- Michael B. Oren. Published by OUP Inc. 198 Madison Avenue New York, New York 10016. 446pp;hbk; ISBN:0195151747
- This review originally appeared in the British Church Newspaper 13/4/07
Israel has never been at peace with its Arab Neighbours since the birth of the State in 1948, because it has been unable to obtain full recognition from any of them for its existence; being limited at best to uneasy and imminently disposable accords with Jordan and Egypt.
The Six Day War of 1967 is one of several that have occurred between Israel and its Arab neighbours since the former came into being and is under consideration this year, it being 40 years this June since it happened.
When this war took place world opinion was very different from what it is today. By and large the Western World was sympathetic to little Israel in its heroic struggle against the combined forces of Egypt, Syria, Jordan & Iraq, whilst the ‘Palestinian’ issue was still only of regional concern and had not yet gathered the mythological history that has subsequently enveloped it. However this view was beginning to change by the end of the Yom Kippur War of 1973, as a preoccupation with Arab oil, revulsion toward the time of Empire and a pro-Socialist disenchantment with United States capitalism and its client states began to take hold. As a result Israel became cast as villain rather than victim.

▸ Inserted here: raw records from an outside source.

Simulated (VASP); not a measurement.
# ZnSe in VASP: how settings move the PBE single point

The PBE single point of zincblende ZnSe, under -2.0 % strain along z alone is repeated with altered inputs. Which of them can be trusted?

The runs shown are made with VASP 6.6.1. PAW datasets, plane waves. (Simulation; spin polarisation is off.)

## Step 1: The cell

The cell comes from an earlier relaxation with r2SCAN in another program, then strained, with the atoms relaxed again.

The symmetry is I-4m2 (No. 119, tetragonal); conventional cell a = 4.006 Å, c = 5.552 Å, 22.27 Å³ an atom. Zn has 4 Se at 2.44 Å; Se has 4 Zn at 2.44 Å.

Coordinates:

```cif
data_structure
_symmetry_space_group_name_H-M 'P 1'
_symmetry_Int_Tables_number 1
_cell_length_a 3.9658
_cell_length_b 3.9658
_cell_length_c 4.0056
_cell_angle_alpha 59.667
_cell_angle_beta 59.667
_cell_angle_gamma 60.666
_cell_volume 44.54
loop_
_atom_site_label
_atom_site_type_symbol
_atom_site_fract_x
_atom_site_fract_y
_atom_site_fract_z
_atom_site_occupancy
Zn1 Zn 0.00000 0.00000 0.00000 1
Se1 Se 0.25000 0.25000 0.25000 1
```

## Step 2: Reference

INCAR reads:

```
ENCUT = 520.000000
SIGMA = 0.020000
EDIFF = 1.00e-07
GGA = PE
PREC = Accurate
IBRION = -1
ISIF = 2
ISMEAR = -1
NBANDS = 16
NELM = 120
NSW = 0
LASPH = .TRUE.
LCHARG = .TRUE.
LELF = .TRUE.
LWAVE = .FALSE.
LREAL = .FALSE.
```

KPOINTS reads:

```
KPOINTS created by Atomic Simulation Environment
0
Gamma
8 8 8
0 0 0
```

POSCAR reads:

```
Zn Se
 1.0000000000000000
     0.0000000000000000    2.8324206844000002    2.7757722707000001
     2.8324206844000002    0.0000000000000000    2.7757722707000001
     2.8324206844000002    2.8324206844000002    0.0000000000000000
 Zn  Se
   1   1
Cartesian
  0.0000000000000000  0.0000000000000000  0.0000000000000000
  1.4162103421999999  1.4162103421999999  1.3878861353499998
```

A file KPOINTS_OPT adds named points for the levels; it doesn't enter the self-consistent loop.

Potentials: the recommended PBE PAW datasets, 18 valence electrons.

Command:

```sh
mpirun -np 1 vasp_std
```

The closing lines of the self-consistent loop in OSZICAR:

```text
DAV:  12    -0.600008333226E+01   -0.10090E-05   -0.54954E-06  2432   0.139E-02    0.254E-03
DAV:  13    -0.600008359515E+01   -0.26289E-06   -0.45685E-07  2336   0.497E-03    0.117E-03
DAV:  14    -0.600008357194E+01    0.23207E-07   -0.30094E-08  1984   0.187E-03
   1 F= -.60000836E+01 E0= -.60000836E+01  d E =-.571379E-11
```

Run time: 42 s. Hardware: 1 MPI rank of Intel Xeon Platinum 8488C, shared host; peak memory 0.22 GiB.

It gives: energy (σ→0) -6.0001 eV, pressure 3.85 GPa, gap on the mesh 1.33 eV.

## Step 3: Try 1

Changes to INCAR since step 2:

Where public opinion reverses itself over time, anniversary occasions present the ideal opportunity for indulging in ‘historical revisionism’. Whilst many factually faithful historical studies have emerged to correct past mistakes, ‘historical revisionism’ has now come to imply rewriting history to match the preferred beliefs currently in vogue, and a spate of such dubious activity can now be expected from the pro-Arab lobby. Already Arab apologists attribute Israel’s supernatural success to its American support, conveniently overlooking the fact that both Egypt and Syria were armed to the teeth with the latest Soviet weaponry, whilst Jordan and Iraq were equipped with British armaments.
One of the books recently written to commemorate this event, which owes nothing that I can discover to ‘historical revisionism’ and can therefore be read with some confidence is, “Six Day’s of War” by Michael Oren.
In contrast to studies written immediately after 1967, which provided military
rather than political perspectives and tended to be partisan, Oren has produced
a more definitive study, drawing from hitherto classified material on every
side in the conflict that was previously unavailable, As he notes
“The War of Attrition, the Yom Kippur War, the Munich massacre and Black September, The Lebanon War, the controversy over Jewish settlements and the future of Jerusalem, the Camp David Accords, the Oslo Accords, the Intifada – all were the result of six intense days in the Middle East in 1967.”
Oren provides a wealth of detail at both national and personal level regarding the participants and their backers. In particular he unmasks the sinister role that Syria played in the whole affair, always plotting and intriguing behind the scenes to commit others, whilst carefully limiting its own involvement. Sounds familiar today! It was not by chance that Syria emerged as the nation with least losses in the Arab post war casualty audit!
The sheer military incompetence of the Arab forces makes for fascinating reading, and the incidents noted provide remarkable parallels with the behaviour of Israel’s enemies in the Old Testament. As the book reveals you did not need to belong to Yeshua to know that God was mightily at work on behalf of His people.
One notable name that features sporadically in the early 1960s as a guerrilla leader of al-Fatah, busy conducting border raids into Israel from Lebanon, is Yasser Arafat, later to become Chairman of the PLO in 1969. Another is the enigmatic Gamal Abdul Nasser, the principal Arab protagonist in the war, a bluff and impulsive individual, who had assumed the role as leader of the Arab world. Having much to live up to, and the Syrians as ‘friends’, were strains that ultimately undid him!
Most accounts of the Six Day War acknowledge that it was started by a pre-emptive Israeli attack upon the Egyptian forces massed in The Sinai Desert, but few previous reports carry any in depth detail of the harrowing weeks of tension for both sides, which included regular skirmishes, prior to the onset of war on June 5th.
Ultimately this war, as with all the others waged by the Arab nations against
Israel, was not about land per se. As far as the Arabs were concerned it
was a war about religious supremacy. Eretz Israel belonged to Islam and
could belong to no other faith. It was a Muslim possession and had been
wrested from their control by an infidel nation, whose people had once been
subject to Islamic rule. Such a slight upon Islam could not and would not
What for Israel was a question of sheer survival was for the Arabs one of credibility. That could only be restored by the destruction of Israel. However Adonai had other ideas!